Although France was the first country in the world to decriminalise homosexuality – in 1791 during the French Revolution – the policy of discrimination was reintroduced under the Nazi-allied Vichy regime.

Under the guise of protecting young people, the Vichy government in 1942 introduced a distinction between the age of consent for heterosexual and homosexual sex.

That age was set at 13 for heterosexual couples (though raised to 15 a few years later), while it was set at 21 for homosexuals.

Decades of persecution

Same-sex couples risked prison until 1982, with convictions including “moral indecency” and “leading a minor to debauchery”.

Sociologist and historian Antoine Idier told the French news agency AFP: “Judges used a much broader criminal arsenal and all kinds of articles to repress homosexuality, even though they were not explicitly intended to do so.”

It is estimated that between 1942 and 1982, some 50,000 people were convicted for homosexual offences.

Of those, 10,000 were targeted under under Article 331 of the Penal Code. They were almost exclusively men from the working class. A third of were married, widowed or divorced, while a quarter had children.

Ninety-three percent of the convictions carried a prison sentence.

According to research by sociologists Régis Schlagdenhauffen and Jérémie Gauthier, a further 50,000 people were convicted under a separate “public indecency” law that was incorporated into the Penal Code in 1960.

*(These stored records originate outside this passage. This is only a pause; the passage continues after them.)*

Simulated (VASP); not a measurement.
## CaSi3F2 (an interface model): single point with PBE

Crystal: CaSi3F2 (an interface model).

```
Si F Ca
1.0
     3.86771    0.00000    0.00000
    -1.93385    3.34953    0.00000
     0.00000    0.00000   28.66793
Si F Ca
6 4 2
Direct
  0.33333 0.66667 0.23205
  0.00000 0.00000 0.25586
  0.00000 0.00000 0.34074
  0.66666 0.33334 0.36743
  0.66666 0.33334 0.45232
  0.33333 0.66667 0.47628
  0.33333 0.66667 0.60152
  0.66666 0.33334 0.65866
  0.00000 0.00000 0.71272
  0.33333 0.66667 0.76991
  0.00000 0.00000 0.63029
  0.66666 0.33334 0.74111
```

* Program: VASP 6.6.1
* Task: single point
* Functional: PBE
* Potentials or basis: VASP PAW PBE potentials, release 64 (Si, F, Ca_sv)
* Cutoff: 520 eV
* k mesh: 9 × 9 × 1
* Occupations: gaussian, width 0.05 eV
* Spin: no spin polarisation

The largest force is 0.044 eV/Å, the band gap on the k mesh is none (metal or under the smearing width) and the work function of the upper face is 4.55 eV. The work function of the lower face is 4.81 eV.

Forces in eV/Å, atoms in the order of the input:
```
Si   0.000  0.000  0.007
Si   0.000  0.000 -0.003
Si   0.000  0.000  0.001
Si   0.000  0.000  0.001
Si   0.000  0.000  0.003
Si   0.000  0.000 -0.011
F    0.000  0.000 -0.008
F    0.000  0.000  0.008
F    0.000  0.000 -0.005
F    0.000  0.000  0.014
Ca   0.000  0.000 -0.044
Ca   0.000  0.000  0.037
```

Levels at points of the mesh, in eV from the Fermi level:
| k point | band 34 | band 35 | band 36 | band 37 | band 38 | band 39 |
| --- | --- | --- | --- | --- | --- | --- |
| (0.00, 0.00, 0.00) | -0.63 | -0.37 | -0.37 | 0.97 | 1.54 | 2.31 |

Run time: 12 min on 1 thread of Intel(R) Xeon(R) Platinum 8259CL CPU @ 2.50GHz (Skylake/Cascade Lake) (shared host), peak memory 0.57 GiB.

Both offences were punishable by six months to three years of imprisonment and several thousand francs in fines.

Parliamentary battle

Those who were convicted were granted amnesty in 1981, erasing their criminal records.

The Socialists’ bill hopes to go further by enshrining France's responsibility in its policy of homosexual persecution.

It also creation the new offence of “negationism” for those who deny that people in France were deported because of their homosexuality.

However the bill has little chance of being adopted in its existing form given that France’s Senate, the upper house, is dominated by the rightwing Républicains party, whose members rejected same-sex marriage a decade ago.